| An
environmental group that supports bottle bill legislation
is claiming that the Aluminum Association has overstated
a recent increase in the national aluminum can recycling
rate.
While the Aluminum Association reported a recycling rate
of 51.2 percent in 2004, up from 50 percent in 2003, the
Container Recycling Institute (CRI), a non-profit based
in Arlington, Virginia calculated that the recycling rate
was 45.1 percent in 2004, up from 44.3 percent in 2003.
Why the difference? Jenny Gitlitz, research director at
CRI, said the Aluminum Association included imported scrap
cans in its recycling rate calculation. She said the cans
are first counted in the recycling rate of the exporting
country and are counted again as recycled cans in the
U.S. “You have the same can being counted twice
and that’s just not right,” Gitlitz said.

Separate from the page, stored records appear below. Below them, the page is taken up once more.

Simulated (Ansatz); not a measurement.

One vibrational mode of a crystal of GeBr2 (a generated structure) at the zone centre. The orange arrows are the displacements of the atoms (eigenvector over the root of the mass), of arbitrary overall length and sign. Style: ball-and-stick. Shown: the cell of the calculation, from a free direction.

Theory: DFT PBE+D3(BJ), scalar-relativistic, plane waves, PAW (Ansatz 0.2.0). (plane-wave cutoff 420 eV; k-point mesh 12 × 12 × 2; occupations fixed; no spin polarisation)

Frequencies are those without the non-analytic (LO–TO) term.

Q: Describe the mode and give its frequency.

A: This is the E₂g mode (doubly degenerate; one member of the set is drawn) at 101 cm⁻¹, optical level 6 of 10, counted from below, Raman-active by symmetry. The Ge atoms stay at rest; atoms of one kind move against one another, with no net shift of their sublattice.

Gitlitz said that the numbers by the Aluminum Association
conflict with the methodology established by the U.S.
Environmental Protection Agency for calculating recycling
rates of all materials in the waste stream. Using the
EPA guidelines and data provided by the U.S. Department
of Commerce, CRI deducts the number of scrap cans imported
to the U.S. They reported that 55 billion aluminum cans
were wasted and not recycled in 2004, 9 billion more than
were wasted in 2000. “So, this isn’t just
something that CRI has come up with on its own. It’s
really us following the methodology that the U.S. EPA
has established,” she said.
According to CRI, 30 percent of the increase reported
by the Aluminum Association was from 490 million more
scrap cans imported into the U.S. in 2004 than in 2003.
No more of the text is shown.